This galaxy earns its identity 'peculiar galaxy' for good reason. One would assume those apparent 'bars' would be feeding gas and dust to the core like every other barred spiral. But the core shows little sign of a high-calorie gas and dust diet. So are they really bars? The most energetic star forming regions are in the outer arms. The plot gets even more interesting when Halpha, UV, and IR emission points to a
local superbubble outside the galaxy itself.
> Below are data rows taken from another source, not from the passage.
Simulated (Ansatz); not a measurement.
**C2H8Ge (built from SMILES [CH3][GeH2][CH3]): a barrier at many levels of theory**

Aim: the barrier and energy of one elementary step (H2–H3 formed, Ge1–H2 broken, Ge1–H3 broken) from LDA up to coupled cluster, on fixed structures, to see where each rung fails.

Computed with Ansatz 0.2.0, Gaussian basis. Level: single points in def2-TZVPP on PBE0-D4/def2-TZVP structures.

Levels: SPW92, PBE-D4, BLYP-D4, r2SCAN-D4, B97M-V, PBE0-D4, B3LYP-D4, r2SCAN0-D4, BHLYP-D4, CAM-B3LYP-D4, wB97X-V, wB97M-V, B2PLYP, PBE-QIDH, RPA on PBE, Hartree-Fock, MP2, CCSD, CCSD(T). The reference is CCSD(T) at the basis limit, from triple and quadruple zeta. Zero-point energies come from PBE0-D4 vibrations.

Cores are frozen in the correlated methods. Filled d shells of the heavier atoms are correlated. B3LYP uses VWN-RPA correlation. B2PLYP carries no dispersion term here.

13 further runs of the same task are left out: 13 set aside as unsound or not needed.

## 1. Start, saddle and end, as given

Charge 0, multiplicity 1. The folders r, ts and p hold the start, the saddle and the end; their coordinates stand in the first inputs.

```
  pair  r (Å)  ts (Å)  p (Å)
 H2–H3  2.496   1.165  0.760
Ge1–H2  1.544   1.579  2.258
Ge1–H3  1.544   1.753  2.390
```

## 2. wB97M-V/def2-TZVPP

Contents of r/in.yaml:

Magnetic fields stirred by the same interaction that shaped the barlike structure and arms have also had a significant impact on the outer halo development of this galaxy. SN1999gn occurred on the rim of the superbubble, further evidence that bubbles formed by multiple SNa one day compress enough gas to form rim clusters, some of whose stars in turn go SN in a few million years. 2442's magnetic 'island' feeds energy and particles into the same region as the superbubble. Our own Carina nebula is a hotbed of SN bubbles breeding new new clusters which have their own SNs, which make even newer bubbles which become new clusters, etc. It differs from the 2442 activity in that Carina has relative little magnetic activity. NGC 2442 might seem an unimpressive S-shaped smudge in our eyepieces, but it has devotees of every photon energy band—radio, microwave, IR, visible, UV, and xray—rushing to their theoretical models and N-body simulators.